Saturday, January 15, 2011

The next big thing in digital: Visual Search and Image Recognition









 




The likes of Google and Facebook are going beyond the hypertext form of indexing into a visual realm. Say hello to the hyperimage.

It's being used for online shopping in Google's Boutiques.com website and will be coming soon to all Facebook users as part of its 'facial recognition' photo tagging feature, enabling your name to be suggested to friends when a photo looks like you.






But the potential for this goes far beyond the mere enhanced shopping or stalking experience. This could be another step closer to the real Memex.

With the sea of data that traverses the internet every day, the web now faces the same challenges that traditional media, librarians and scholars have struggled with for years. How do we sort all that information out and present it so that it makes sense? And how does one find quality information that's relevant?
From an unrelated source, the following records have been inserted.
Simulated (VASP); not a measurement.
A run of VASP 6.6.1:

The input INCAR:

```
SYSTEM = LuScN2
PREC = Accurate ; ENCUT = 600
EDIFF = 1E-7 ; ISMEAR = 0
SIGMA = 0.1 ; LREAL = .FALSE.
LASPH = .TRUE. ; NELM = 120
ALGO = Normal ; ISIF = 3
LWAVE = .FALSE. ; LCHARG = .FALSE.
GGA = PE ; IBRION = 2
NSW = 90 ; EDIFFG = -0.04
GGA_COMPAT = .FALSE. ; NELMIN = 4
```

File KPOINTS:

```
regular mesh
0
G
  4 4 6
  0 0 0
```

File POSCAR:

NYU Professor Clay Shirky highlighted this issue during his presentation at the Web 2.0 Expo in New York:
"All of those other media types have the same economics. Whether it's a printing press or a TV tower: 'It cost me a lot of money to get started, and so I had to filter for quality'.
So here's what the internet did: it introduced for the first time post-Gutenberg economics. The cost of producing anything by anyone has fallen through the floor, and as a result, there's no economic logic that says you have to filter for quality before you publish."


It's Not Information Overload. It's Filter Failure.

In the pioneering article, 'As We May Think', published in the Atlantic Magazine's July, 1945 issue, Dr. Vannevar Bush clearly vents his frustrations on the way scientific research is organised and retrieved, based on the system design issues he observed which are quite similar to what's happening on the web today:

"Our ineptitude in getting at the record is largely caused by the artificiality of systems of indexing. When data of any sort are placed in storage, they are filed alphabetically or numerically, and information is found (when it is) by tracing it down from subclass to subclass. It can be in only one place, unless duplicates are used; one has to have rules as to which path will locate it, and the rules are cumbersome. Having found one item, moreover, one has to emerge from the system and re-enter on a new path.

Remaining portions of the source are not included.